Friday, January 18, 2008
Owning His Words
Then they cried out to the LORD in their trouble; He saved them out of their distresses. He sent His word and healed them, and delivered them from their destructions. Let them give thanks to the LORD for His loving kindness, and for His wonders to the sons of men! Psalm 107:19-21 (New American Standard Bible)
For any who have read my devotionals over the course of the last year or so, you have been aware of an ongoing battle in my life. While I have not given specific details it was quite apparent that I was struggling to possess victory in this area. My days were marked with guilt for failure, shame for a stronghold, frustration that freedom eluded me, and an endless trail of self effort and self reformation. I knew a lot of truth and shared it freely on a daily basis. But the bottom line was that I had yet to fully embrace that truth and see it change me at the very center of my being. To make matters worse, I had no idea why this was the case for me.
Yesterday, God showed me what I was missing all along. He made it clear to me that while I had cried out for His deliverance many times, I had failed to believe that He had done it! After my prayers were ended I would pick myself up and immediately work to bring about the change I so desired. My bondage was emotional dependency on others and I tried countless ways to over come it. I read books, I talked to friends, I sought professional counseling, I began attending meetings for Adult Children of Alcoholics, I listened to music, I rid my home of all the things that connected me to a significant person, and I finally bought into the lie that this is just the way I will always be and I must learn to guard myself in order to not form any future emotional ties to people. While I knew in my head that Jesus had come to set the captives free, I accepted the distorted version of truth that I would have to remain a prisoner.
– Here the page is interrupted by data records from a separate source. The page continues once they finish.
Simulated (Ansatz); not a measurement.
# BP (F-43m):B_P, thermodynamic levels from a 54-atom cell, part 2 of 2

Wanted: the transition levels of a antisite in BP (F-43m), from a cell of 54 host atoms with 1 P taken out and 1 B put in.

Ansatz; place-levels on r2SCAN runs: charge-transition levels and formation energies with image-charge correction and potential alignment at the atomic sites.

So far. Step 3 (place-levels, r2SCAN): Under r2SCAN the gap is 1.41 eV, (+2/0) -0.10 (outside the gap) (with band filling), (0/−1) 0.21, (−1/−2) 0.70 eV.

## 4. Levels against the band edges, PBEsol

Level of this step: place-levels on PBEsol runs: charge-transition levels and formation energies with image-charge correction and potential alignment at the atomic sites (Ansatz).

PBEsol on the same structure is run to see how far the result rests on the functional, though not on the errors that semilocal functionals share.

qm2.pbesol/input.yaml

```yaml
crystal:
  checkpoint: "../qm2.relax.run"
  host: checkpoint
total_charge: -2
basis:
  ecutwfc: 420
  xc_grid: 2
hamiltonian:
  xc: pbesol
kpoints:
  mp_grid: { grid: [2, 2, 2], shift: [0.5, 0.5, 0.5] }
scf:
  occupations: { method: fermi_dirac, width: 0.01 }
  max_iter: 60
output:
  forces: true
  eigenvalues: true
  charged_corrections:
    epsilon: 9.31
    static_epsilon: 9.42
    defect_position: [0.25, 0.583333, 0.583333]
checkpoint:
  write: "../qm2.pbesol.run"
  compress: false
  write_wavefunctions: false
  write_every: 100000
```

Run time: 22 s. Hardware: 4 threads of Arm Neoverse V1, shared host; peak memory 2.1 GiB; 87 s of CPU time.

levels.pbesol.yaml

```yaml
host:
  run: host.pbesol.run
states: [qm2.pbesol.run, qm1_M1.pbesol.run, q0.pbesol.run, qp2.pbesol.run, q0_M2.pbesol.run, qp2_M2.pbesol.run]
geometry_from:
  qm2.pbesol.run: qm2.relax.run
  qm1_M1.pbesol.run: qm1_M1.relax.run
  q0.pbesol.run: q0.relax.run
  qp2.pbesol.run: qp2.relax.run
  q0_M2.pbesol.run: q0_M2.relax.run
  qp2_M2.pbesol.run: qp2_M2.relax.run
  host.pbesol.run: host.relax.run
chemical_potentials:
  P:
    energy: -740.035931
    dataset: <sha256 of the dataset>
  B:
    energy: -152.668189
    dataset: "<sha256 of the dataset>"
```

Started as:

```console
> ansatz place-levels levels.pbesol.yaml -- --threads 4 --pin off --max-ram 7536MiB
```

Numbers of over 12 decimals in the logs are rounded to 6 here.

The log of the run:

That was the case until yesterday morning when God whispered to my spirit these words…”Pam, I have already healed you of your emotional dependency. I did it the moment you asked. But you have not claimed my healing and therefore have not been living out of it. Instead you have been living deceived. Receive what I have done and walk in the freedom that is yours.” The moment I embraced His words and acknowledged my healing, the power of emotional dependency was broken! I have finally come to own what was already mine and I have not stopped thanking God for it.
Father, thank you for each person who lifted me up in prayer and desired to see me walk in the truth and freedom they knew You offered. Having known the experience of being a captive makes me more appreciative of my freedom. I dance in delight of my deliverance. Amen.